Insight / Blog

Customer loyalty, returns and the power of memories

Posted on 2nd June 2020

Summary: eCommerce returns cover a wide range of experiences, usually ranging from minor inconvenience to major mistakes. So how can retailers ensure that their customers have a positive memory of their experience, even if they ended up returning a purchase?

eCommerce returns cover a wide range of experiences, usually ranging from minor inconvenience to major mistakes.

So how can retailers ensure that their customers have a positive memory of their experience, even if they ended up returning a purchase?

A cycle of psychology

Put simply, the path to customer loyalty lies in creating positive experiences at the right times. Don’t just take our word for it ­– this concept was developed by eminent psychologist and Nobel Prize winner, Daniel Kahneman in his ‘Peak-End Theory’, which explains how humans recall and interpret events.
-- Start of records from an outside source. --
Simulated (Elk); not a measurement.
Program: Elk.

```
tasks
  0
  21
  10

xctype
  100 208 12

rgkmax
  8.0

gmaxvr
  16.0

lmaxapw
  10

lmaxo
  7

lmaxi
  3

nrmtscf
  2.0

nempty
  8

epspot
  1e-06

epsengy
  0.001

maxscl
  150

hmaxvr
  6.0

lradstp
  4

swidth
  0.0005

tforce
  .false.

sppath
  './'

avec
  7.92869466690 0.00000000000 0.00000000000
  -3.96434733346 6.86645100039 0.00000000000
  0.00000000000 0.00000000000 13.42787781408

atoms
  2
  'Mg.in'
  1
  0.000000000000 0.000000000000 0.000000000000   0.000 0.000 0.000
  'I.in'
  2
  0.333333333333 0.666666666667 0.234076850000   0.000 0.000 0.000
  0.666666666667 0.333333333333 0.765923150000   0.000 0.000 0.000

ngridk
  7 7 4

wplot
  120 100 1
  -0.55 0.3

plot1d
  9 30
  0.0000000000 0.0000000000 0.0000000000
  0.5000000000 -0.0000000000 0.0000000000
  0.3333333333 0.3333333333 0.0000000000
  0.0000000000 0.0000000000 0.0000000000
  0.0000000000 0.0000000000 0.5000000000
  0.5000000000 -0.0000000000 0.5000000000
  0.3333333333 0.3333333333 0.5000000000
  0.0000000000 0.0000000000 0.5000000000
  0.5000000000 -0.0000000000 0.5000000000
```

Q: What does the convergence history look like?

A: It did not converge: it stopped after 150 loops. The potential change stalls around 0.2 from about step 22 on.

You’d think that we simply look back on experiences as a whole and make an overall judgement, but the research shows we’re a bit less rational than that. Instead, as Kahneman writes in his bestseller ‘Thinking, Fast and Slow’, “people judge an experience largely based on how they felt at its peak (i.e. its most intense point) and at its end, rather than based on the total sum or average of every moment of the experience.”

For some customers, their peak might be in receiving their purchase, but the final interaction with a brand might be to return it – and so this will be the standard by which the experience is judged. That’s why we built digital tools to create a positive experience of the returns process, through clear communications, a simple digital journey and better information for the retailer. In turn, retailers can sort out any problems quickly and do their best to right any problematic situations.

Doing this right sends a powerful psychological message to customers. Security is one of the most important aspects of ecommerce. While shoppers now feel much more comfortable buying goods online sight unseen, the security of knowing that any issues can be dealt with without a confusing and frustrating returns process is a powerful motivator to return next time they want to shop.

Going digital means making things visible

It’s impossible for a retailer to sustain growth when they don’t have a full grip on their consumer ecosystem, but to truly achieve this means that every touchpoint within the customer experience must be digital, so that it can be tracked and measured and refined.

That includes returns. After all, to fully understand the customer journey you also need the data on how it ends. In our experience, retailers who take the decision to go fully digital in their returns often have something of a revelatory experience. From an unrewarding baseline of working with percentages, they are quickly able to start tracking the causes of returns and customer lifetime values in a way they never have previously. Processes that frustrate or disappoint customers start to stand out, and retailers begin to have a clear (and sometimes slightly scary) view of the proportion of customers who simply ‘write off’ the experience and never come back.

Unfortunately, there is a tendency in retail to view returns as an unpleasant necessity, which leads to a lot of heads in the sand. Returns gets treated as a cost centre, outside the core focus of the business. We disagree. Bringing maximum simplicity to something awkward and annoying for customers has multiple benefits, particularly when it comes to loyalty.

If the science doesn’t appeal, let’s do the math

Creating a swift, efficient, digitally-led returns experience can create great impressions, yes, and is proven to encourage repeat business. But if you’re less interested in the psychology and looking for an immediate business case for digital returns, look at how it can chip away at your returns rate and lower your costs. Returns data can quickly pinpoint brands or SKUs that are repeatedly returned, allowing retailers to rationalise them out of their ranges.

Look at the most relentlessly data-driven retailer out there: Amazon. They’ve got a market-beating returns experience made easier with a simple digital user journey, rapid communications and tons of locations to drop-off returns to. You don’t need to have the same investment as Amazon to make this happen – you can start using the Doddle returns portal to achieve all of these things.

How about using returns data to adjust marketing segmentation? You can omit customers who cost more in returns than they create in sales, and target to your most truly profitable customers. Further, retailers can now understand the value of the return before it has even left customers’ hands, and react accordingly. For a retailer who processes a high volume of returns, the ability to adjust return shipping costs according to product and condition represents a huge potential saving. This way, resaleable and higher-margin goods can be back in stock faster, and anything else can be directly routed to where it needs to go. This alone more than pays for digitisation (especially if you get your digital returns platform completely free of charge!), but factoring in the repeat business from happy and loyal customers, improved segmentation and efficient management of SKUs? It’s a no brainer.